1. Santosh Kumari, sister of Pehlad Singh complainant (now respondent in this petition) was married to Hawa Singh in the year 1982 and she died on Dec. 9, 1984 in mysterious circumstances. On the basis of the information received by the police in this regard, a case under Section 306/34, I.P.C. was registered against Hawa Singh, his father Malha Ram and mother Smt. Jamna. During the course of investigation the police formed the opinion that as a matter of fact the above-noted accused were guilty of the offences under Sections 302/34, I.P.C. The complainant on the other hand was of the view in the light of an extra-judicial confession by the present petitioners before him and members of the Panchayat that they too were guilty of the said offences. But since the police did not accept his view-point, he filed a complaint under Sections 302/34, I.P.C. in the Court of the Magistrate impleading the petitioners and the above noted three persons as accused. Six witnesses were examined at the instance of the complainant in the Court of the Magistrate under Section 202, Cr.P.C. but the said Court, however, chose to summon, in the light of the evidence on record, the above noted three persons only and not the petitioners. The complainant did not feel satisfied with this order of the Magistrate dated July 10, 1985. He, therefore, preferred a petition under Section 397, Cr.P.C. before the Additional, Sessions Judge, Hissar, who vide his impugned order dated January 7, 1986, has not only quashed the order of the Magistrate to the extent he had refused to summon the petitioners as accused persons but has also directed them to face the trial before him as by then, i.e., the date of the passing of the order, the other three had been so committed by the Magistrate. The petitioners now impugn this order of the trial court on two grounds -

(i) The Additional Sessions Judge could not reappraise the evidence in revision and thereby disagree with the factual findings recorded by the Magistrate, and
(ii) The said court has no jurisdiction to try the petitioners along with the above noted three accused in the absence of any order of their commitment for trial.
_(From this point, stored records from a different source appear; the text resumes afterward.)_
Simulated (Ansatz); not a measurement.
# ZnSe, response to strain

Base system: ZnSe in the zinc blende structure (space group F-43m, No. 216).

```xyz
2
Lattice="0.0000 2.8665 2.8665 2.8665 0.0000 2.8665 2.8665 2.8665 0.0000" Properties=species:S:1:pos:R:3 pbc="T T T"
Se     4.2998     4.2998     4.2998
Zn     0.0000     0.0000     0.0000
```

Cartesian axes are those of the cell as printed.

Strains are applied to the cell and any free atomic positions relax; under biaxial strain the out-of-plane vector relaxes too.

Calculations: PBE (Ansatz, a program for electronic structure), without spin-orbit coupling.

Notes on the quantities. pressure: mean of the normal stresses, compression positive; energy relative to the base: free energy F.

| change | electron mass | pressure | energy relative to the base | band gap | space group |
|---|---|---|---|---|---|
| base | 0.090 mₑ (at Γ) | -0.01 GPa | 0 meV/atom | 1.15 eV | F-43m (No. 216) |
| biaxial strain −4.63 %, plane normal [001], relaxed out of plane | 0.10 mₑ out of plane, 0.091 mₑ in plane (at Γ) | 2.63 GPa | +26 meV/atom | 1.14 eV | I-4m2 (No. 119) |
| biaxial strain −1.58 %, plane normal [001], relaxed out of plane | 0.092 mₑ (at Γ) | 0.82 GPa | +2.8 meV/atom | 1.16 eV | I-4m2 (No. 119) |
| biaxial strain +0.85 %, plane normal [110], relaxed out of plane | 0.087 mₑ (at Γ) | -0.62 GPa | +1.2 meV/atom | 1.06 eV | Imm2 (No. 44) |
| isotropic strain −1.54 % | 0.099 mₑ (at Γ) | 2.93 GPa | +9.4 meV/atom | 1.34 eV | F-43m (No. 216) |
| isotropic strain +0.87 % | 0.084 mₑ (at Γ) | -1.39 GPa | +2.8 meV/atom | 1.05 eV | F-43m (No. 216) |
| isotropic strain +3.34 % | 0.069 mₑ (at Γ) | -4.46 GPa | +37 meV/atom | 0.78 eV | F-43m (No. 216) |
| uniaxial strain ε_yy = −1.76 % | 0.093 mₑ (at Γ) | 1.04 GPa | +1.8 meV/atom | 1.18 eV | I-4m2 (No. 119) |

Having heard the learned Counsel for the parties at some length, I, however, find no merit in these contentions.

2. So far as the first aspect of the matter is concerned. I find that the Additional Sessions Judge has hardly recorded any independent finding in the light of the evidence on record to summon the petitioners and has rather depended on the findings recorded by the Magistrate. This is so very clear from the following observations which occur in the impugned judgment:

The main evidence before the trial Court was of Pehlad Singh who deposed about the extra-judicial confession having been made by the two respondents before him and before the Panchayat. Bir Singh had found Santosh Kumari alive in the morning of 9-12-1984. It is strange that on the basis of this evidence the trial Court summoned Hawa Singh, Mahla Ram and Smt. Jamna but refused to summon the two respondents simply because according to the committing court they had been dragged unncessarily and their names had not occurred anywhere except in the judicial confesssion which was made basis for summoning of the husband, father-in-law and mother-in-law of Smt. Santosh. There was no other evidence before the committing court for summoning the three under Section 302/34, I.P.C. It is very strange that the persons who made the extra-judicial confession and implicated themselves in the crime as much as the others three have been left out. There is absolutely no substance in the observations of the trial Court that they have been dragged unnecessarily. Their names occurred in the extra judicial confession as much as names of others three had occurred. Consequently, I quash the order of the committing court to the extent it had refused to summon the two respondents to stand their trial under Section 302/34, I.P.C. along with three others named above, They are accordingly ordered. to be summoned to face their trial.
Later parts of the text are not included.